NEW YORK: Pakistani Christian refugees seeking asylum in Sri Lanka are on the verge of being deported.
According to details provided by the Human Rights Watch, no less than 142 Pakistanis have been booked by the Sri Lankan police in June 2014 and are being locked up and are at risk of deportation. Human Rights Watch further states that: The Sri Lankan controller general of immigration should not deport members of Pakistani minority groups until the UN refugee agency (UNHCR) has had full access to them and determined their need for international protection. As the data reveals most of these refugees are members of the Ahmadiyya minority, while the detainees also include Christians and Shia Muslims. UNHCR, thus far has not had access to these detainees, held in the Boosa detention centre despite the fact, that the UN refugee agency had previously accepted six of the detainees as refugees. Conversely, media reports quote the Sri Lankan Immigration Controller Chulananda Perera as saying that the government was able to deport the detained Pakistanis because it had not given them permission to register asylum claims.

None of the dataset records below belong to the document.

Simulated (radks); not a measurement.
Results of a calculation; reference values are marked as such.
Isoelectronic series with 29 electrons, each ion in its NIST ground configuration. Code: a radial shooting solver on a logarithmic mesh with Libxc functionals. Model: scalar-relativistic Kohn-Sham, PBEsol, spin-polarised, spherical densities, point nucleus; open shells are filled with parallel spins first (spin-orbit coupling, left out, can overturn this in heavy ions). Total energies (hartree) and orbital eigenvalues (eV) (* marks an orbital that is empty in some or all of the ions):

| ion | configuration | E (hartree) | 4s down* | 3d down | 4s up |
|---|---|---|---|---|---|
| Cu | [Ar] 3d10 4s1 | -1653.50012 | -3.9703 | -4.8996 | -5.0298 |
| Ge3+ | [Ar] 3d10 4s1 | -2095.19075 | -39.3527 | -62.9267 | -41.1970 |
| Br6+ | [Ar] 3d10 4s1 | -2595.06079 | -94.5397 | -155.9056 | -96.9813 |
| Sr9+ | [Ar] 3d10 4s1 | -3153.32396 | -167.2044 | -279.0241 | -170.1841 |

Bill Frelick- Refugees Director said: Sri Lankan authorities are threatening Pakistani minority group members with deportation at the very time when persecution of these groups is escalating in Pakistan. Preventing asylum seekers from lodging claims in no way absolves Sri Lanka from its duty not to return them to possible persecution. Sri Lankan authorities should know that Pakistan fails to protect its minority communities from persecution. Sri Lanka must honour its international obligations, and allow UNHCR access to ensure that no detainee is deported to face the risk of persecution or torture. What is noteworthy is the fact that the states are subject to non-refoulement obligations under Article 16 of the International Convention for the Protection of All Persons from Enforced Disappearance which says:
1. No State Party shall expel, return (“refouler”), surrender or extradite a person to another State where there are substantial grounds for believing that he or she would be in danger of being subjected to enforced disappearance.
2. For the purpose of determining whether there are such grounds, the competent authorities shall take into account all relevant considerations, including, where applicable, the existence in the State concerned of a consistent pattern of gross, flagrant or mass violations of human rights or of serious violations of international humanitarian law.
However, regardless of noticeable persecution of religious minorities in Pakistan, the government of Pakistan has thus far given air to contempt towards these asylum seekers who are forced to flee from the country owing to the growing hostility. Moreover, a leading Pakistani newspaper quoted the Foreign Office spokesperson -Tasnim Aslam as saying: These people obtained asylum in Sri Lanka by badmouthing Pakistan. This statement gives clear indication of Pakistani Government’s stance about the persecuted asylum seekers abroad.